The God’s Eye View starts off mild, then builds suspense at the same time we start caring about the characters.
Evie Gallagher like any mother, wants to take care of her young son, Dash. Dash is deaf and Evie is divorced, with her ex-husband only peripherally involved so Evie needs her job. Evie is good at her work and enjoys the technical challenges and the trust and access to her boss, Anders. Evie’s job? She’s an analyst at the NSA and her boss is the director.
Anders is also fanatical about building complete surveillance, complete information access on everybody and complete ability to track and monitor everyone. He’s amoral and manipulative and sees everything he does as good for the country. In other words he is one scary, creepy menace.
The Plot
Evie keeps her head down and does her job developing a tracking system that leads her to discover a high up NSA stationed in Turkey has contacted a “subversive” journalist. Evie reports that contact to Anders and also asks him whether her report about a CIA analyst in contact with a different “subversive” had anything to do with the analyst’s reported suicide the next day. Anders denies it, but she can’t quite trust him – but she does not want to suspect him.
The plot builds from here. Anders calls in his favorite nasty guys to take down the two men in Turkey, but one of the take downs, meant to be a straightforward kidnapping/murder, backfires when the kidnappers go public with their captive. Meanwhile Anders discovers that the high NSA official, now dead, very likely knew of his pet project, God’s Eye. Anders goes into high gear to stomp out any possibility of his project becoming public.
The book moves fast. Evie is smart and connects the dots all too soon for Anders who orders her death. Unfortunately for him, one of his nasty guys, Manus, has fallen for Evie and protects her. Anders spins out of control, not caring who or how many people he has to kill in order to protect his big secrets.
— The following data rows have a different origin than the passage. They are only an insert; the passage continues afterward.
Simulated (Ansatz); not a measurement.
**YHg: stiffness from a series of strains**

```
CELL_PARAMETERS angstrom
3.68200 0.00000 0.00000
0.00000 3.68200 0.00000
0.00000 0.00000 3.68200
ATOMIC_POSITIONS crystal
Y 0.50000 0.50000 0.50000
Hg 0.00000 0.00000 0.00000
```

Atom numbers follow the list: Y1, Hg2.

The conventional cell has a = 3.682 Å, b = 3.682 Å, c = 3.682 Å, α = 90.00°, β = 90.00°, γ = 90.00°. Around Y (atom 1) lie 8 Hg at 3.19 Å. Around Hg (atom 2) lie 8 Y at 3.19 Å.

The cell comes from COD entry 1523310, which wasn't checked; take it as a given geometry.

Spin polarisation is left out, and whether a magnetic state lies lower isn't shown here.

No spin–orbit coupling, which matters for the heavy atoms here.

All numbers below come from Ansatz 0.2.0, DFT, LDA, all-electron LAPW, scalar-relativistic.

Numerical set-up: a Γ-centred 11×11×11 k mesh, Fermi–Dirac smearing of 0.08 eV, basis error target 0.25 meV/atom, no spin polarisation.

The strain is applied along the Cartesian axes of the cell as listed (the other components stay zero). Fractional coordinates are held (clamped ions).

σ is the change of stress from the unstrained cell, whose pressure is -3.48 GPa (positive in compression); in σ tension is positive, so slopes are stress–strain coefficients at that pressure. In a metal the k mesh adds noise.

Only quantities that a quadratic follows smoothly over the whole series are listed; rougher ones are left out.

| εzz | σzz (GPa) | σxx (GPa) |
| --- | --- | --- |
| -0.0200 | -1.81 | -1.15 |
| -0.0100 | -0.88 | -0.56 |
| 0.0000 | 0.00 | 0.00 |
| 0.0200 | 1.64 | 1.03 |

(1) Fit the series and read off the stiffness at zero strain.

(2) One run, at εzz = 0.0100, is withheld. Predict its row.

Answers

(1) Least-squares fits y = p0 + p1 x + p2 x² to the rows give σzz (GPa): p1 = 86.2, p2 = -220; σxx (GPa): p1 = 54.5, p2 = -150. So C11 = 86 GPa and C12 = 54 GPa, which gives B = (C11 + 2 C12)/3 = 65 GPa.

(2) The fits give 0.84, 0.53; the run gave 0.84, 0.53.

The end is satisfying but not conclusive. Big Brother is still out there, just a bit less virulent.
Characters
The people are well done, especially the main antagonists, Evie and Ander. Eisler shows how someone like Anders, a decorated veteran, patriot, dedicated to serving his country, could go so far into the dark side. Evie is easy to understand. She’s smart, she enjoys being good at her work, she loves her son and needs the best job she can get in order to send him to the special school. The two nasties are less detailed, sufficient for the story.
Backstory
The God’s Eye View is darn scary. We know we don’t get the full story in the news and we know we can’t trust the government to be the shining city on the hill we all hope it to be. Author Barry Eisler uses headlines and the fallout from the Eric Snowden affair to craft an excellent story. With luck it will help us all question what we read and see.
Overall I’d give The God’s Eye View 4 stars. Very well done, reasonably enjoyable and scary as heck.